By MARC McDONALD
Note: welcome to readers of CrooksAndLiars.com.
Like Rodney Dangerfield, unions in America have long struggled to gain respect, especially since 1980. I've long been amazed at all the workers I've talked to over the years who are reluctant to support the union movement.
"Maybe unions were needed back in the 19th century era of Robber Barons," union foes argue. "But these days, unions are a dinosaur. They're no longer needed."
I've heard variants of the above argument repeatedly over the years, from both Republicans and even some Democrats. Of course, it makes no sense. It's like saying, "We already have Free Speech in America, so we no longer need the First Amendment."

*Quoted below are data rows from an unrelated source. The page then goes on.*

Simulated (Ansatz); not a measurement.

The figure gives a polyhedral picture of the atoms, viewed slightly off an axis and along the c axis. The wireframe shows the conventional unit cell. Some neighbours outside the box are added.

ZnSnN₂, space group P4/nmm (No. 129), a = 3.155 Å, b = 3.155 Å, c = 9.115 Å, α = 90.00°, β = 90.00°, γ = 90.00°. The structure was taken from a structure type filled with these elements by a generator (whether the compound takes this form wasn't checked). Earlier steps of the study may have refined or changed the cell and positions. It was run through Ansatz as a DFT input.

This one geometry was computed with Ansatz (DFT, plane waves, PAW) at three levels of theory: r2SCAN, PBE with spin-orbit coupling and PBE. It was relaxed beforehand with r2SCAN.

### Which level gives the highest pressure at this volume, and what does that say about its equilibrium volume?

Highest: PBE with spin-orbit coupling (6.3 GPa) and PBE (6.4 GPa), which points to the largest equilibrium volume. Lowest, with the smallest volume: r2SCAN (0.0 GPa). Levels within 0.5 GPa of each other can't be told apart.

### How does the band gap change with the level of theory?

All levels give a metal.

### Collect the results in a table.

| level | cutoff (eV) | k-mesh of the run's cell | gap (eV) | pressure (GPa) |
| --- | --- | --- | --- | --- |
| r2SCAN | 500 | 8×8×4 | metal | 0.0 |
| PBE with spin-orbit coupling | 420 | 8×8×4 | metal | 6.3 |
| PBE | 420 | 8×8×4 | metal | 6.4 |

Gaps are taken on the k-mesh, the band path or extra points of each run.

Indeed, unions tend to get blamed for all kinds of ills facing present-day America. After all, wasn't it "greedy, overpaid" union members that resulted in America losing its manufacturing base?
That seems to be the Conventional Wisdom these days.
But there's only one problem. It's not only bullsh*t---it's the total opposite of the truth.
Unions, in fact, help make a nation more competitive.
Don't believe me?
Take a look at two of the most heavily unionized nations in the world: Germany and Japan. Both nations are thriving and have jobless rates far below the U.S. rate. Both nations still have large manufacturing sectors, which are heavily unionized. And both nations are exporting more than ever---even to low-wage nations like China. (Japan, for example, is one of the few nations on earth that has enjoyed a trade surplus with China much of the time in recent years).
In short, Germany and Japan are the polar opposite of the U.S. these days. While the U.S. continues to rack up record trade deficits, both Japan and Germany enjoy vast trade surpluses.
Not only are Germany and Japan heavily unionized, both nations have strong pro-worker laws that back up their labor movements. In both nations, for example, it's virtually impossible to fire full-time workers. Mass layoffs are very rare in both nations.
Every worker in Germany enjoys a minimum of six weeks' paid vacation per year. In fact the average is two months. And even in Japan these days, employees work fewer hours on average than Americans (who work the longest hours of any developed nation).
According to the International Labor Organization, "Americans work 137 more hours per year than Japanese workers, 260 more hours per year than British workers, and 499 more hours per year than French workers."
Americans, in fact, are the most overworked people in the First World.
We're the only industrialized nation without a national paid parental leave benefit. We're the only nation without a legally mandated annual leave. We're the only First World nation with no required paid sick days.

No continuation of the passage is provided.